One thing that’s not is dispute, not up for debate is this: Kenny Atkinson’s love of the game.

That’s the point Alex Schiffer makes in his Athletic profile of the Nets coach Tuesday. Kenny Atkinson has, time and time again, found his way into locker rooms and onto basketball courts when few —maybe only him— believed he was ready.

Schiffer writes about how the 52-year-old wanted to stay in the game after his playing career ended, how he first thought he might be an agent, then decided coaching was his future. In particular, Schiffer tells a story about how the Nets coach button-holed Mark Fleisher, the new owner of Paris Racing Basket, at Summer League, hoping for an assistant coaching job.

After spending days looking for Fleisher, Atkinson finally found him; at a hot dog stand in the main lobby of the Delta Center, the home of the Utah Jazz. Atkinson was hoping to get him at a better time, but decided to give Fleisher his elevator pitch.

“Hey, I’m Kenny Atkinson,” he told him. “I heard you just bought the team in Paris. I heard you just hired a coach. If you need any help with an assistant coach, I’d love it. I speak French, my French is pretty good.”

Fleisher told Atkinson that he was still sifting through everything that comes with buying a team, but took down Atkinson’s information. Atkinson left the conversation with Fleisher’s promise to touch base soon.

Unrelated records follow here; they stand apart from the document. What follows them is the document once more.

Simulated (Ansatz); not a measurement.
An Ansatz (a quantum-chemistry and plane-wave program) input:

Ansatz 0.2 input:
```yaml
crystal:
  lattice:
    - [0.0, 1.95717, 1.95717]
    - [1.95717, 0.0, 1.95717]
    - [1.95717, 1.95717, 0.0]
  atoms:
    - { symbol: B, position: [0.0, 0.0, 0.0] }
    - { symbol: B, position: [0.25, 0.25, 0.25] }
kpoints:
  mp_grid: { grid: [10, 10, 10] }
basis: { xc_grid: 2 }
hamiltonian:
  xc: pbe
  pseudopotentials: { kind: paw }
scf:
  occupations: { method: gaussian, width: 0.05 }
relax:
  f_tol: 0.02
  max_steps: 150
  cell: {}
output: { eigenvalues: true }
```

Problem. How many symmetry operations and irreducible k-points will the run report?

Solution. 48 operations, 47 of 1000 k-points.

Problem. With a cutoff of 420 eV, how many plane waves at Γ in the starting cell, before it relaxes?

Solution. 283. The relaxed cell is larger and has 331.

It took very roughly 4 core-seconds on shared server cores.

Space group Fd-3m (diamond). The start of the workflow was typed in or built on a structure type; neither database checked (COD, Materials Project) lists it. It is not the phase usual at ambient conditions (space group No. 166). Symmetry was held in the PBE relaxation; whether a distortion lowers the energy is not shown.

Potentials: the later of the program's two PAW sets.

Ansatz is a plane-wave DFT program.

Ultimately, Fleisher offered Atkinson a job, but not a paycheck. If he agreed to sacrifice a salary — and accept a rent-free apartment near the Eiffel Tower, the assistant coaching position was his. Atkinson told Schiffer he had saved enough money as a player to allow him to pay out-of-pocket his first year as a coach.

Then, he discovered something else. He loved development, helping players get better.

Atkinson quickly developed a reputation among the players for being detail-oriented and a wizard at player development, which became his calling card to the NBA...

Atkinson created complex drills for the players that could be applied in games, and spent hours watching film with them, pointing out subtle ways they could improve on a play or on their overall game. When players struggled to grasp what Atkinson was trying to say, he found a better way to convey it: do it himself.

Still fresh from his playing days, Atkinson regularly jumped in drills with players to show them what he was seeing and why.

Before there was Joe Harris, Spencer Dinwiddie and D’Angelo Russell, there was John Linehan, Atkinson’s first science project.

“I credit him for a lot of my success in Europe,” Linehan said. “He taught me the approach to be a professional. He was hard-nosed. Mainly known for my defense, working with him every day, watching film with him and not really understanding the professional game. He helped me understand the European way of basketball.”

Getting into it with his players became as trademark ... and it continues through today. Listen to what Garrett Temple told Schiffer.

“I’ve never seen anything like it before,” Temple said. “Gets into drills, runs the point guard, or the two or three, tries to jump in and do verticality drills, gets dunked on all the time. But a guy that is so invested, he really enjoys doing things like this. I’ve never seen anything in terms of a coach being in a drill like Kenny is...

Four months into his tenure with the Nets, Temple said he doesn’t understand why any player wouldn’t want to play for Atkinson, because his desire to play with his players shows how he can relate to them and display his investment in the team.

Atkinson’s big jump game in 2008 when Daryl Morey, the Rockets GM, offered him a job that he wasn’t sure he’d take, a player development coach in Houston. He was, as he noted, a Europhile, loved France. Among those who convinced him to take the chance was Shaun Fein, a friend in French basketball who he later hired first as a video coordinator then Long Island Nets head coach.

“I was one of the ones that said, ‘You’d be crazy not to do it,’” Fein said. “And to get back to the States, be around family and things like that.”

Schiffer says that Atkinson has not forgotten his experience, offering help and tips to those who are on the way up. The game is the thing.